Mac shop owner caught up in Hunter Biden's laptop scandal sues Twitter for $500 million

He argues the social media company falsely labeled him a hacker

The computer repairman at the center of the Hunter Biden laptop scandal is suing Twitter for defamation, alleging the social media company falsely labeled him a hacker and forced him to close his business.

John Paul Mac Isaac, the former owner of the Mac Shop in Wilmington, Delaware, filed the lawsuit in the Southern District of Florida on Monday, seeking a whopping $500 million in punitive damages from the company over its handling of the New York Post stories involving him.

In October, Mac Isaac was publicly identified as the computer repairman in original possession of a laptop belonging to Democratic President-elect Joe Biden's son, Hunter Biden, after the Post published a series of bombshell reports about a laptop belonging to Biden that contained highly sensitive materials about the Biden family and their overseas business dealings.
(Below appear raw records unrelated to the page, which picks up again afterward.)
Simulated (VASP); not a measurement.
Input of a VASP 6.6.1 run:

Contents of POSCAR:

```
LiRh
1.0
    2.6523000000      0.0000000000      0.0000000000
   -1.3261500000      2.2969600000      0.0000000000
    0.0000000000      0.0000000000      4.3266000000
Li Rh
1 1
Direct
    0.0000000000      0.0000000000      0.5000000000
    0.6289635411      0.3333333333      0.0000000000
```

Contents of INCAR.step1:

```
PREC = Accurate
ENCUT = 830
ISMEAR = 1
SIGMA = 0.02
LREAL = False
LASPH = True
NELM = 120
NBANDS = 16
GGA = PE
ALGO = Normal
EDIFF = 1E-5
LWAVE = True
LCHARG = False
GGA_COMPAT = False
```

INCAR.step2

Biden had reportedly dropped off the now infamous laptop and hard drive at Mac Isaac's shop in April 2019 but never returned to retrieve it. Mac Isaac, after discovering the sensitive material, reportedly made copies of the hard drive and handed them off to the Post — through President Trump's lawyer Rudy Giuliani — and to the FBI.

Upon publication, Twitter acted quickly to censor to the reports on its platform, locking the New York Post's account and restricting users' ability to share the stories. The company initially justified its actions by claiming the reports violated its "hacked materials" policy. That policy has since been updated in the wake of the scandal.

In the lawsuit, Mac Isaac now claims Twitter made that decision to "communicate to the world that [he] is a hacker," adding that his business began to receive negative reviews and that he began to receive death threats as a direct result of the company's actions. Because of Twitter's moderation decision, he is "now widely considered a hacker," he states.

"[But] plaintiff is not a hacker and the information obtained from the computer does not [constitute] hacked materials because Plaintiff lawfully gained access to the computer, first with permission of its owner, Biden, and then, after Biden failed to retrieve the hard drive despite Plaintiff's requests, in accordance with the Mac Shop's abandoned property policy," a portion of the lawsuit states.

In a video posted on YouTube in December, Mac Isaac spoke out against assertions that he is a Russian agent and a hacker, saying that being a hacker is a "death sentence" in his industry.

"To imply that I'm a hacker or that information is hacked has an irreversible impact on my business and my character," he added.